2. Motion for Summary Judgment.

Motions for summary judgment are governed by Fed.R.Civ.P. 56(c)(2), which provides, in pertinent part, that judgment "should be rendered if the pleadings, the discovery and disclosure materials on file, and any affidavits show that there is no genuine issue as to any material fact and that the movant is entitled to a judgment as a matter of law." Fed.R.Civ.P. 56(c)(2).

A moving party must show that no genuine issue of material fact exists by demonstrating that "there is an absence of evidence to support the non-moving party's case." Celotex Corp. v. Catrett, 477 U.S. 317, 325 (1986). Once the moving party meets the requirement of Rule 56 by either showing that no genuine issue of material fact remains or that there is an absence of evidence to support the non-moving party's case, the burden shifts to the party resisting the motion who "must set forth specific facts showing that there is a genuine issue for trial." Anderson v. Liberty Lobby, Inc., 477 U.S. 242, 256 (1986). It is not enough for the [nonmoving] party to "rest on mere allegations or denials of his pleadings." Id. Genuine factual issues must exist that "can be resolved only by a finder of fact because they may reasonably be resolved in favor of either party." Id. at 250.

In determining whether a genuine issue of material fact exists, facts and inferences must be viewed most favorably to the non-moving party. To deny the motion, the Court need only conclude that a result other than that proposed by the moving party is possible under the facts and applicable law. Aronsen v. Crown Zellerbach, 662 F.2d 584, 591 (9th Cir. 1981). The Ninth Circuit has emphasized that summary judgment may not be avoided merely because there is some purported factual dispute, but only when there is a "genuine issue of material fact." Hanon v. Dataproducts Corp., 976 F.2d 497, 500 (9th Cir. 1992). The Ninth Circuit has found that, to resist a motion for summary judgment, the non-moving party:

(1) must make a showing sufficient to establish a genuine issue of fact with respect to any element for which it bears the burden of proof; (2) must show that there is an issue that may reasonably be resolved in favor of either party; and (3) must come forward with more persuasive evidence than would otherwise be necessary when the factual context makes the nonmoving party's claim implausible.
British Motor Car Distrib. Ltd. v. San Francisco Automotive Indus. Welfare Fund, 882 F.2d 371,374 (9th Cir. 1989).

B. Jensen's Claims Must Be Dismissed.

1. Claim for Payment of Benefits Under 29 U.S.C. § 1024(b)(1) Against FedEx and Standard.

Jensen's first claim for relief asserts he is entitled to benefits because FedEx failed to provide him with a summary description of the material changes in his rights under the long term disability benefits plan, relying upon 29 U.S.C. § 1024(b)(1) and 29 U.S.C. § 1022(a). Jensen contends Standard is obligated to pay benefits to the extent of its insurance agreement with FedEx.

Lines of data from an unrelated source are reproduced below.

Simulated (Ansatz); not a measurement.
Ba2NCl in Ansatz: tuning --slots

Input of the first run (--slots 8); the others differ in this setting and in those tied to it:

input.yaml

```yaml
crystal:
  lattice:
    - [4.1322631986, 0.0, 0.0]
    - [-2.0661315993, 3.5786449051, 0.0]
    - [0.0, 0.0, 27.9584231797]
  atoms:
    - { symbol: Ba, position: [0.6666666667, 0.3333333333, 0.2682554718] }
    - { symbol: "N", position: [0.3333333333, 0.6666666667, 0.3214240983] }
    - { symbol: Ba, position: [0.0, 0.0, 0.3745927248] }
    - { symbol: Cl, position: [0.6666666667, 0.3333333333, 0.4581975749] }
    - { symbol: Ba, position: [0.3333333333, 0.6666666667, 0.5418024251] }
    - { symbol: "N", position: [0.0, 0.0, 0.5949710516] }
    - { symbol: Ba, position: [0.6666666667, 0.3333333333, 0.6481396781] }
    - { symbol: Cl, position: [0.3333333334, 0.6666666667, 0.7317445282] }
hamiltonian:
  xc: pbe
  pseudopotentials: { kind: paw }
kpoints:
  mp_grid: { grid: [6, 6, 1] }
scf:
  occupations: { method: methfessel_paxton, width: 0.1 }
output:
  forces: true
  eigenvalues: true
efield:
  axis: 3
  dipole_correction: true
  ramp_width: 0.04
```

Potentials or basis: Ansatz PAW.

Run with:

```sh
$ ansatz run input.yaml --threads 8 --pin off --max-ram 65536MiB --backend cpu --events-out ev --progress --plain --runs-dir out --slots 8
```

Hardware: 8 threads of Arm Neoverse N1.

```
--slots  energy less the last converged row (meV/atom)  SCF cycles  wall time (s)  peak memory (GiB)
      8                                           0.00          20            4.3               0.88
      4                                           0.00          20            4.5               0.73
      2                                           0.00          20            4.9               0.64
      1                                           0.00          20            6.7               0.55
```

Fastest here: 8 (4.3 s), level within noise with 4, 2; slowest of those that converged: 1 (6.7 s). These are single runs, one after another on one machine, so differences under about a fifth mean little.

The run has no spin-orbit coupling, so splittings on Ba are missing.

Section 1024(b)(1) states:

Publication of the summary plan descriptions and annual reports shall be made to participants and beneficiaries of the particular plan as follows:
(1) The administrator shall furnish to each participant, and each beneficiary receiving benefits under the plan, a copy of the summary plan description, and all modifications and changes referred to in section 1022(a)(1) of this title —
(A) within 90 days after he becomes a participant, or (in the case of a beneficiary) within 90 days after he first receives benefits, or
(B) if later, within 120 days after the plan becomes subject to this part.
29 U.S.C. § 1024(b)(1).

Jensen claims that FedEx failed to provide him with a copy of the correct brochure when he requested a copy of the summary plan description. He contends that elimination of the custody exception in the Standard Policy constituted a material change of rights and obligations under the Plan, and that FedEx failed to notify him of such change under 29 U.S.C. § 1022(a) within the applicable time limitation. He alleges that he should therefore receive benefits under the Sun Policy provisions rather than under the Standard Policy provisions, and is claiming money damages for failure to disclose the material change in the Plan that eliminated the custody exception.

29 U.S.C. § 1022(a) states:

A summary plan description of any employee benefit plan shall be furnished to participants and beneficiaries as provided in section 1024(b) of this title. The summary plan description shall include the information described in subsection (b) of this section, shall be written in a manner calculated to be understood by the average plan participant, and shall be sufficiently accurate and comprehensive to reasonably apprise such participants and beneficiaries of their rights and obligations under the plan. A summary of any material modification in the terms of the plan and any change in the information required under subsection (b) of this section shall be written in a manner calculated to be understood by the average plan participant and shall be furnished in accordance with section 1024(b)(1) of this title.

Jensen's claim is not materially different than that of an employee claiming he or she never received a copy of the plan brochure upon request. However, the mere fact that Jensen did not receive a copy of the Standard Policy and in fact received a copy of the outdated Sun Policy is not sufficient for Jensen to recover benefits. "Ordinarily, a claimant who suffers because of a fiduciary's failure to comply with ERISA's procedural requirements is entitled to no substantive remedy." Parker v. Bankamerica Corp., 50 F.3d 757, 768 (9th Cir. 1995) (citing Blau v. Del Monte Corp., 748 F.2d 1348, 1353 (9th Cir.), cert. denied, 474 U.S. 865 (1985)). If a plaintiff is seeking to invalidate a plan or be awarded money damages based upon disclosure violations, the majority of courts require "a showing of active concealment or of some significant reliance upon or possible prejudice flowing from a faulty summary plan description." Henne v. Allis-Chalmers Corp., 660 F.Supp. 1464, 1474 (E.D. Wis. 1987) (citing Blau, 748 F.2d at 1353).

In Henne, the employer failed to amend its plan summary or otherwise notify the participants of a material change, which had the effect of narrowing when benefits had to be paid. But there was no "active concealment," and no claim that the employer refused to let participants examine or obtain a copy of the plan. Although Allis-Chalmers took no steps to notify the beneficiaries of the plan amendment, it took no steps to keep the plan document secret. Absent any flagrant and egregious violations of ERISA disclosure provisions, the court in Henne held that the terms of the new plan controlled. Henne, 660 F.Supp. at 1475; see also Pisciotta v. Teledyne Industries, Inc., 91 F.3d 1326, 1330 (9th Cir. 1996) ("Any ERISA claimant who suffers because of a fiduciary's failure to comply with ERISA's procedural requirements is ordinarily not entitled to a substantive remedy such as the retroactive reinstatement of benefits"); Parker, 50 F.3d at 768-69 (noting that the failure to comply with ERISA's procedural requirements does not compel an award of employee benefits).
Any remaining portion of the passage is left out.